Now I am going to make you exclaim: “Why didn’t I think of that before!” The cockpits of medium and large-sized sailing yachts amount to relatively small bathtub-like depressions in decks that otherwise shed rapidly all green water that falls on them. The weight of water that can be contained in such a self-bailing cockpit is relatively small compared to the hull’s overall carrying power, and when green water does land in such a cockpit it won’t put the boat under. Also, such a cockpit is apt to be one or two feet above the waterline and there is ample hydraulic head to make water drain from it at a fairly rapid rate.

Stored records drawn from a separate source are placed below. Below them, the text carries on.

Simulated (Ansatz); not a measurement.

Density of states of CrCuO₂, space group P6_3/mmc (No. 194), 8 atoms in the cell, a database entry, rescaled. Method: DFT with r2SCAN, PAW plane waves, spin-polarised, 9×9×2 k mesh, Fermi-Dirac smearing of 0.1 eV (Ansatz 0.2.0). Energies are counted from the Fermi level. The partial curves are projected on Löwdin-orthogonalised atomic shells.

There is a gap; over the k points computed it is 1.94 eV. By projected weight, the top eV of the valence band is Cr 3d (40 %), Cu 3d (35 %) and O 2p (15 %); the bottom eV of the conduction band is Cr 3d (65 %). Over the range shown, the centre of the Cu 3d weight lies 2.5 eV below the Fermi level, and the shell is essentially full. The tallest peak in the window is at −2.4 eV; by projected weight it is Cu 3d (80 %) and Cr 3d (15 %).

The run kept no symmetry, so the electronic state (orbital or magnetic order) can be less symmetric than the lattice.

Now consider a larger inboard-engined pleasure boat. Its hull is high-sided enough so that the cockpit floor can be located a foot or so above the waterline, without at the same time having it so high in the boat that the cockpit would seem low-sided and easy to fall out of. If the bulkhead and door separating the cabin forward from the cockpit is fitted with several scuppers along its port and starboard edges of fairly generous size, then we have a self-bailing cockpit that will take quite a lot of green water and let it drain out promptly enough to keep things under control.
When a weekend group of perhaps five or six people get aboard, their weight is such a small proportion of the total that it makes the boat settle in the water imperceptibly. If the engines are Complete Guide to Below Deck Sailboat Systems: Ventilation, Marine Heads, Water Systems and morebelow decks and the hatches are snug, the engine compartment will be kept dry, and if the stern tends to settle under a load of water in the cockpit, gunning the engines will push the boat along and hold the stern up long enough for the water to drain.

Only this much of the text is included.